This is the first entry of me realizing my dream. Now that I’m a father, I’m trying to write more things down to leave for my baby girl and all of the other children that the Lord allows me to have. The goal of this blog is to capture all of the moments of this journey to start roasting coffee and hopefully open my own coffee shop in the future. And Lord willing, it’ll be full of joyful, tough, funny, and terrible moments that shed some light on the spark of a dream that hopefully lights up the city of Louisville. I hope that if my dreams come true, it’ll inspire you to pursue yours and find ways to bring light and life to the places you find yourself now. In order to do this journey any justice, I have to start at the beginning.
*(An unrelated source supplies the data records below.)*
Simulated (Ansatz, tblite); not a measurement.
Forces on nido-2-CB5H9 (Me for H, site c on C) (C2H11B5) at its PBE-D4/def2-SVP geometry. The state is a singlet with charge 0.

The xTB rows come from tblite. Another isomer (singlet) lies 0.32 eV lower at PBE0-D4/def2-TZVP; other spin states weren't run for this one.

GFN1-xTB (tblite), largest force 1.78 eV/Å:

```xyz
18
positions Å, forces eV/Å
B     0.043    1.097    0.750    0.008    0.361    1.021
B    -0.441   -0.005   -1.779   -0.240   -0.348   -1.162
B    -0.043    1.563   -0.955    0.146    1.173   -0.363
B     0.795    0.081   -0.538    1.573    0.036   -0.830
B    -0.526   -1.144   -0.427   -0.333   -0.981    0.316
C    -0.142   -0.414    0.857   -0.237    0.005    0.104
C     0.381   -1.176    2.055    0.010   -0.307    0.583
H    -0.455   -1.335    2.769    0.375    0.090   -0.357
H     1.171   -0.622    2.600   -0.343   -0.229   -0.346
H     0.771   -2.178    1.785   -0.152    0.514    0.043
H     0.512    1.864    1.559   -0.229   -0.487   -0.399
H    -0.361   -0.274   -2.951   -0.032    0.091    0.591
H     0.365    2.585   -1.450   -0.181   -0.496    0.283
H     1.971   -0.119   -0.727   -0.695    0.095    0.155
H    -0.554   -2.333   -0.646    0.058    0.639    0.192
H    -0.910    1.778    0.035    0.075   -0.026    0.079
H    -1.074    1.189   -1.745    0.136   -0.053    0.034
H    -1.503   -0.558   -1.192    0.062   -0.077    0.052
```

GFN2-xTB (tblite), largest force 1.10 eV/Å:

My first cup of coffee was in Enid, Oklahoma in the summer of 2005. My parents never drank coffee, and my mother to this day won’t drink the coffee that I roast because “It’s not that your coffee is bad, but all coffee is just gross.” So how did I get a hold of my first sip of this golden nectar? My grandma. My grandparents stayed with us that summer because my dad got a temporary duty placement in San Antonio. I was a military brat for the first 10 years of my life, so my grandma coming in really helped out my mom for the summer when she had to raise two lil’ hellions all on her own (sorry mom!). To this day, I can not think of a single morning where my grandma was not clutching her Folgers instant coffee in her hand. One day I got brave enough to ask her what she was drinking, and if I could have some too. She happily obliged, and fixed me up a cup of coffee that I’ll never forget to this day: it was the worst thing I had ever tasted. But the thing is, I never really wanted or cared about the coffee: I cared about the connection. Every morning my Grandma would sit on the porch with her partner Ron and have their ritual morning cup of joe, and I was just so curious as to what could be so good to arrest their attention for so long as they sat and sipped away. Maybe, somewhere in my 9 year old brain, I wanted some of that peace. Or maybe I just wanted to be a grown up; I guess we’ll never know. What we do know however, is that the coffee was so bad that this would be the first and last time that I ever drank coffee in my childhood. It would take me another 10 years and the perfect persuasion to get me to ever drink that horrid elixir again.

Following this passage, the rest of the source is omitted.